Sunday, September 27, 2020

Stock Price Disconnect

Stock prices, market cap, and the actual value of a company are often entirely disconnected.

A reader wrote to me asking about Pitney Bowes stock. I wrote about it before, didn't think much of the company, based on my experiences with their products many years ago. I mean, postage meters, how outdated is that?

Recently, I ran into an employee of the company and he explained to me their new product strategy. They're trying to offer companies a one-stop solution for shipping needs. You can log onto their site and it will determine which is the best shipping option for you, UPS, Federal Express, or the United States Postal Service. And then can print labels for all three services, depending on how fast you want the product to get to its destination, and how much you want to pay.

In this era of e-commerce, it seems like a smart business plan and one with a future. Whether or not it is very profitable or not remains to be seen. There are good business plans out there that make money, and as long as you make a penny more then you spend, you could stay in business. This doesn't mean the company is worth an awful lot of money.  It's a good business plan they have - it is not a license to print money, by a long shot.  I doubt this is "the next big thing!®"

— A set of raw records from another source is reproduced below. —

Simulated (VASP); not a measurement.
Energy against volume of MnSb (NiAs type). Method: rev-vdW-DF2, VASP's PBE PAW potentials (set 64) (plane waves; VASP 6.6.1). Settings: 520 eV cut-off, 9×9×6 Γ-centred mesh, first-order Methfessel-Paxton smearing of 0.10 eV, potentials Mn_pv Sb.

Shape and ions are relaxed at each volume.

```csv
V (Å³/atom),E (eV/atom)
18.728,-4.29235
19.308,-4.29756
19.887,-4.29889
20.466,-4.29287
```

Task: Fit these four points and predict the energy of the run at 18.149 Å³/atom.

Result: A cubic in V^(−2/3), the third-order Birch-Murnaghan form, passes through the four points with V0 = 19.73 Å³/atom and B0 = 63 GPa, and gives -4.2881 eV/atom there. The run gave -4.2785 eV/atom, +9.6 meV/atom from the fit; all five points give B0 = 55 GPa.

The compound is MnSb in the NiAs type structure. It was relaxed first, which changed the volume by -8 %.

The reader apparently bought a lot of Pitney Bowes stock a while back when somebody was hyping it, claiming it was going to go through the roof. However it didn't go through the roof, it merely sort of did okay, and in fact dropped in value. It went up in value probably because people were hyping the stock and it went back down to earth when people realized it was just a thing not necessarily the next big thing.

I think the same is true of Kodak stock.  People hype the stock on the Internet, and it goes up in value, because the plebes think Kodak's vague and indecipherable plans are the next big thing because of some complicated plan to issue cryptocurrency that has yet to come to fruition (and maybe never will).    People buy into hype, and cryptocurrencies are a prime example.  People are throwing money at anything that has "crypto" attached to it, just as folks threw money at "dot com" back in the day (which was not that long ago!).

There's nothing wrong with just being a thing and not the next big thing. A stock that pays regular dividends from a company that makes regular profits is not a bad idea. I have no idea if this describes Pitney-Bowes, but it describes it awful lot of other companies.

Unfortunately, we have this casino mentality in the stock market these days. People want to latch onto the next big thing and hope that they can take a small amount of money and parlay it into a huge amount of money. But most, like our reader, end up taking a small amount of money and making it even to a smaller amount of money, often an amount of money they can't afford to lose.

There are no get rich quick schemes that actually work. The best thing is to invest in a panoply of different things and hope that some of them make money while maybe a few make spectacular amounts of money - but expect that some will lose money.  Over time – and that's the key, time - you'll accumulate wealth. Not a whole lot at once, but a little bit over a long period of time. And relatively speaking, you have a long period of time to invest, unless you're an old fart like me.

I am out of the game at this point. Stock Investing is no longer of interest to me as I am riding the part of the roller coaster where you put your hands up and go "Whee!" all the way down to the end.

And by the end, well, if you don't know what I'm talking about, then you haven't been listening very closely.  Everyone's investment timeline is finite.